As those who follow the FCPA are already aware, Frederic Bourke, Jr. was recently found guilty by a federal jury of (among other charges) conspiracy to violate the FCPA for his role in a scheme to bribe “foreign officials” in Azerbaijan in connection with the privatization of the State Oil Company of Azerbaijan. See here for the DOJ News Release.

Contrary to numerous media reports, Bourke was not on trial for “violating the FCPA” (the original indictment against Bourke contained substantive FCPA charges, however the superseding indictment removed the substantive FCPA charges in favor of conspiracy charges).

Regardless, the Bourke trial was closely followed by the FCPA bar as FCPA trials are very rare. Because FCPA trials are rare, so too are FCPA jury instructions. The Bourke jury instructions (see here) provide for an interesting, albeit frustrating, read. In instructing the jury on the conspiracy counts, the jury was instructed on the seven elements of an FCPA violation.

“Big picture” these FCPA instructions (which begin on Pg. 23 and which the jury was duty-bound to accept) are a mess.

The problem starts with the second element “interstate commerce” and contains a fundamental misstatement of the law. The instructions say (on pg. 24) that a “domestic concern” (as Bourke is under FCPA-speak) “must have intended to make use of the mails or a means or instrumentality of interstate commerce” in order to violate the FCPA. This is the so-called “territorial” jurisdictional provision found at 78dd-2. However, the 1998 amendments to the FCPA expanded the jurisdictional reach of the FCPA, as applied to “domestic concerns,” by adding an alternative “nationality” jurisdictional provision found at 78dd-2(i) which removes the interstate commerce / U.S. territorial nexus requirements. Thus, a “domestic concern” can be charged and found liable for a substantive FCPA violation even if the prohibited activity took place entirely outside of the U.S. The jury instruction that the “domestic concern” “must have intended to make use of the mails or a means or instrumentality of interstate commerce” is thus just plain wrong.

The second problem is found in what the instructions say is the fifth element of a substantive FCPA violation – the knowledge of payment to a foreign official. The instructions say (on pg. 26-27) that a “foreign official” is: (1) an officer or employee of a foreign government; (2) any department, agency, or instrumentality of such foreign government, or (3) any person acting in an official capacity for or on behalf of such government or department, agency, or instrumentality. So far so good as the instruction merely tracks the language of 78dd-2(h)(2). The problem is the next sentence of the instruction – “[a]n ‘instrumentality’ of a foreign government includes government-owned or government-controlled companies” (see pg. 27).

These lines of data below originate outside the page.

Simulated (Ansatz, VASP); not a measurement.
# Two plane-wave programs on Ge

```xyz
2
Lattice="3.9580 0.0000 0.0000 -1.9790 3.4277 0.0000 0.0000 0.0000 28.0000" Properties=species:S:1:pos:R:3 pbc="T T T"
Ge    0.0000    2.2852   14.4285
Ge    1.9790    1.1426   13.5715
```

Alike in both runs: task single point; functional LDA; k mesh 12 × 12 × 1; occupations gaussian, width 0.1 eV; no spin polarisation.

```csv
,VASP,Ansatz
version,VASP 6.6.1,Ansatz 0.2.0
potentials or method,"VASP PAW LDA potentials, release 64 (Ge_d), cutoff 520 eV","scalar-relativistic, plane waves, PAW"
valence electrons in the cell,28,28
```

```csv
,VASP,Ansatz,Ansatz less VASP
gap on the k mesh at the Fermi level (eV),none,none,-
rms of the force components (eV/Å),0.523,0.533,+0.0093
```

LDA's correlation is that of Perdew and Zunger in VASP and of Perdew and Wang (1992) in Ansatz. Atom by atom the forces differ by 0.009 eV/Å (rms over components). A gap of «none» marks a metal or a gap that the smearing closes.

Where did that come from? Certainly not the text of the FCPA, as the statute does not define the term “instrumentality.” While it is true the the Department of Justice and the Securities and Exchange Commission take the position that government-owned or government-controlled companies are “instrumentalities” of a foreign government and that all employees of such companies (regardless of rank or title) are thus “foreign officials” under the FCPA, this is an unchallenged and untested legal theory.

As I am exploring in a current work-in-progress, DOJ/SEC’s aggressive interpretation of the “foreign official” element – to include employees of government-owned or government-controlled companies – is ripe for challenge in that it is, among other things, not supported by the FCPA’s extensive legislative history and is undermined by reference to other U.S. statutes which cover foreign or domestic government instrumentalities. Another way to look at it is this way – if the DOJ/SEC’s interpretation were to be applied in an intellectually honest fashion, would not all GM or AIG employees be considered U.S. “foreign officials” because the U.S. government owns or controls those companies?

A further problem with the instructions, is that even accepting the broadness by which the instructions define “foreign official” that term is not used consistently throughout the instructions. For instance, in discussing the sixth element of an FCPA violation – purpose of payment, the instructions interchangeably use the terms “foreign official” and “foreign public official.” (see Pg. 28). Even more confusing is that the instructions, when discussing that solicitation of a bribe is not a defense, (see Pg. 29) say that “[i]t is not a defense that the payment was demanded by a government official as a price for gaining entry into a market or to obtain a contract or other beneift.” Thus, literally in the span of three pages, the instructions refer to the key “foreign official” element of an FCPA violation three different ways – “foreign official,” “foreign public official,” and “government official” even though the later two terms appear nowhere in the statute.

What a mess!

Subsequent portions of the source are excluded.